Anyway, I feel fairly positive about my review, which is on Friday, although the manager doing it is the strictest and most arbitrary person on staff. (Not by coincidence, she's also the youngest manager, and the most recently promoted.)

As for New Year's Eve plans, I'm working tonight until seven, and then the House o'Squid is off to the House o'Cats to spend the evening with [livejournal.com profile] peace_bloom and [livejournal.com profile] sajee, drinking wine and ... well, I'm sure we'll come up with other things to do.

I shall return the copy of David Starkey's Six Wives that I borrowed months ago, too -- I just started the chapter on Catherine Parr, so I should have it finished in the very near future. How I hate Henry VIII. I know I've discussed this before, but I really hate him quite a lot. I've seen people argue that, by the standards of the age and the behaviour expected for kings, Henry was perfectly reasonable in changing wives the way normal men change their socks, but if that was really the case, it wouldn't have caused any scandal in Europe.

Mostly it just shits me off that Henry was married to two of the most brilliant women of the age -- Catherine of Aragon and Anne Boleyn -- and completely failed to appreciate what he had. I fear I may have become an Anne Boleyn fangirl. It's terribly embarrassing.

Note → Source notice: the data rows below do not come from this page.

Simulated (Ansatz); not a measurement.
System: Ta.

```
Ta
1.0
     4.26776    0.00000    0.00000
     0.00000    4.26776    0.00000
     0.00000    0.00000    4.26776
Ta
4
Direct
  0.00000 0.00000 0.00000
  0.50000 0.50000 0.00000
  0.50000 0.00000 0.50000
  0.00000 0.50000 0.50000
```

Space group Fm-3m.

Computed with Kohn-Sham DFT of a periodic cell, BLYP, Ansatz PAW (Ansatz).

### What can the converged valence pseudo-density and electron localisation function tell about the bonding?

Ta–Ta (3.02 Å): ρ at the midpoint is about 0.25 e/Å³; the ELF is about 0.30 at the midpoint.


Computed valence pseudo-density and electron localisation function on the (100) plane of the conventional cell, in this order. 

Next, I'm tossing up between Alison Weir and Antonia Fraser's biographies of the wives. I'm inclined to go with Weir, purely because I find Fraser's writing a bit ponderous.

(I may also be drawing chibi versions of the Wives. I KNOW, I KNOW. If anyone can point me towards a really good online resource for Tudor female dress, I'd be most grateful. I haven't had time to look myself.)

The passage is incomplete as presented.